The Home and Pro editions, meanwhile, are effectively "Xbox OS for PCs." They turn your computer into an entertainment appliance run and maintained by Microsoft itself. Of course they collect data, just like there are data-collection agents on all the nodes of your average production system cluster. When Microsoft is the sysadmin, Microsoft needs to collect ops data.
And, personally, I don't think that's a bad thing, per se. It's a choice you make. You can take control of your PC while still running Windows, if you like. (It's just a big hassle, because truly administering a modern Windows system is a big hassle.)
There's something fundamentally wrong with that to my mind, given how the Pro release of Windows has always been placed.
I should not need to get an Enterprise release to be able to manage my own machine, restrict the phoning home, and control other basic features of my machine used in a professional context. I've no need of 101 features for managing 1,000 desktops and neither have many smaller businesses who are also now landed with "Xbox OS for PCs".
And Pro really refers to Prosumer not Professional.
Anyhow, it is /not/ ok for an OS to spy on their users by default - even if you can disable it manually.
I skimmed the list and these particular ones jumped out at me:
> URL for a specific two-second chunk of content if there is an error
> Music & TV
> Service URL for song being downloaded from the music service -- collected when an error occurs to facilitate restoration of service
> Photos App
> File source data -- local, SD card, network device, and OneDrive
> only when you have it set to Full level
"you" (probably any users) won't set the level to "full"; this is the default setting (source ). MS only offers "basic" as opt-out (which it really is not).

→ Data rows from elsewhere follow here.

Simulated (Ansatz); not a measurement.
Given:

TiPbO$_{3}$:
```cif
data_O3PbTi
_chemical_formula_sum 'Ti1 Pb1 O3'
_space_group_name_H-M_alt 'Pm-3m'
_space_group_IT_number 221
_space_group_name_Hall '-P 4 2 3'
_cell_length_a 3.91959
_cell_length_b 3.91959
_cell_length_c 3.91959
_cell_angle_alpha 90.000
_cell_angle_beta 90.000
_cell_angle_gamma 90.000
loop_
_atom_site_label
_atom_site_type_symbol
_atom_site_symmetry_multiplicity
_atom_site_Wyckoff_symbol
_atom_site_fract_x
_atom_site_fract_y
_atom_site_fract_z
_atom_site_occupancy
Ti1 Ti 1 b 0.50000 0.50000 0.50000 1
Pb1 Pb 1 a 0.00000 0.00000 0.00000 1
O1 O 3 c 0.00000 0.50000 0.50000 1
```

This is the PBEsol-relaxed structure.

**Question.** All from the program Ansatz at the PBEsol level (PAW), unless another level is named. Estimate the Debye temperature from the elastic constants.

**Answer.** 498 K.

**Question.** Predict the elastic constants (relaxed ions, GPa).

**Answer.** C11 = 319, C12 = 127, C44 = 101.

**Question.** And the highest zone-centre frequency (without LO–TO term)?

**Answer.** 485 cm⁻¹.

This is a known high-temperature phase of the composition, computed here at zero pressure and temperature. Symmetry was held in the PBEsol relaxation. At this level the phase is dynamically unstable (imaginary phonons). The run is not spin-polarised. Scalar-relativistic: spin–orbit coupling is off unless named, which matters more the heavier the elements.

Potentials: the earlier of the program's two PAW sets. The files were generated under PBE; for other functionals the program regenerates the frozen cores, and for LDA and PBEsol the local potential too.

 - https://docs.microsoft.com/en-us/windows/configuration/basic...
 - https://www.ghacks.net/2018/03/12/configure-telemetry-window...
they're capturing more data about you than you probably realise exists to be captured.
Microsoft have marketed it to business and portrayed it as intended for professional business use ever since XP introduced the version split. Until large enough to be allowed near volume licensing SKUs, when you pass some point past a hundred seats, it's the most professional offering a business can get.
That covers nearly all small and medium businesses.
Nope.. I can buy pro but I can only try enterprise.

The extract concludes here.